Winter in Acadia

Posted Dec. 07, 2008, at 7:58 p.m.

It won’t be winter until Dec. 21, but it already feels like winter in Acadia National Park. The summer crowds are long gone, the entrance fees are no longer charged, the Park Loop Road is mostly closed to automobiles, and it’s too chilly for a picnic. Still, the Ocean Drive portion remains open past Thunder Hole, and it’s a great place for a drive or a hike.

Among the many trails in the park, the one along Ocean Drive is a special treat. To get there from Bar Harbor, drive out Main Street toward The Jackson Laboratory, turn left at the closed little restaurant just short of the lab, turn right at the first stop sign, and proceed into the park.

The trail along the shore provides wonderful sights and sounds. You get continual views of the ocean, with ducks and geese diving for fish as the winter sun glitters on the waves. Look closely and you may spot lobster boats, some appearing as tiny dots on the horizon, as the lobstermen extend a tough season to make a living against costly bait and fuel and a record low boat price for their catch.

As for sounds, there’s the crash of the surf, the tap-tap-tap of the woodpeckers, and the guttural knock-knock-knock of the rocks as the rush of the waves rolls them against one another to make new round popplestones.

The trail is an easy one, except for a stretch where a storm has eroded the otherwise smooth gravel. Park maintenance workers will fix it in the spring, just as they repaired another section last year, digging a trench alongside and some “thank you ma’ams,” dips and mounds to divert runoff water and prevent erosion of the trail.

If there are wet spots, remember a park trail specialist’s advice to slog right through without tramping on the grass growing at the trailside.

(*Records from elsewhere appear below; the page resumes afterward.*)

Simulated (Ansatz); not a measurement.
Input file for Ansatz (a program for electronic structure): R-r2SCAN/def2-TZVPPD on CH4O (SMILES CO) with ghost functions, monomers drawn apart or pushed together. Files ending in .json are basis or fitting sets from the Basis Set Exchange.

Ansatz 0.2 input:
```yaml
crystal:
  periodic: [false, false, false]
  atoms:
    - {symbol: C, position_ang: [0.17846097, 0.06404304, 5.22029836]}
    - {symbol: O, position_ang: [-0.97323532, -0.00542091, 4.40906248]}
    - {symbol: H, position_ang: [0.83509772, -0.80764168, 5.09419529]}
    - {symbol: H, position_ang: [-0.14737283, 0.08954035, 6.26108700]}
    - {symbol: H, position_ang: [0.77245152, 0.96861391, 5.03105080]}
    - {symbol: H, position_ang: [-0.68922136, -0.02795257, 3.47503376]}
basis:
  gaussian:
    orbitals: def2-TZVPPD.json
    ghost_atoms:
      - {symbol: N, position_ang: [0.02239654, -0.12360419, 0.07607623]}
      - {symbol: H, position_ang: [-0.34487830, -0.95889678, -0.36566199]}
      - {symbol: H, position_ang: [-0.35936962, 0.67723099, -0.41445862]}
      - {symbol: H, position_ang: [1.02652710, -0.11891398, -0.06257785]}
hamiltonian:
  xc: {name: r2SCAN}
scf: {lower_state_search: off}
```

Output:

After a mile or so, you will climb to Otter Cliff, a favorite lookout spot. The trail goes on until it joins the closed Loop Road and continues to a parking lot with year-round restrooms. It’s a short walk back past Thunder Hole to your car.

When snow comes, the trail will be covered, but that part of Ocean Drive will remain open, and the park keeps it plowed and thoughtfully sands icy stretches. It nudges the snow onto the ocean side of the pavement to make a path for snowmobilers.

That’s for later, when the real winter sets in. Then the carriage roads will remain open for hikers, and they will be groomed for skiers.

Year-round, Acadia is worth a visit.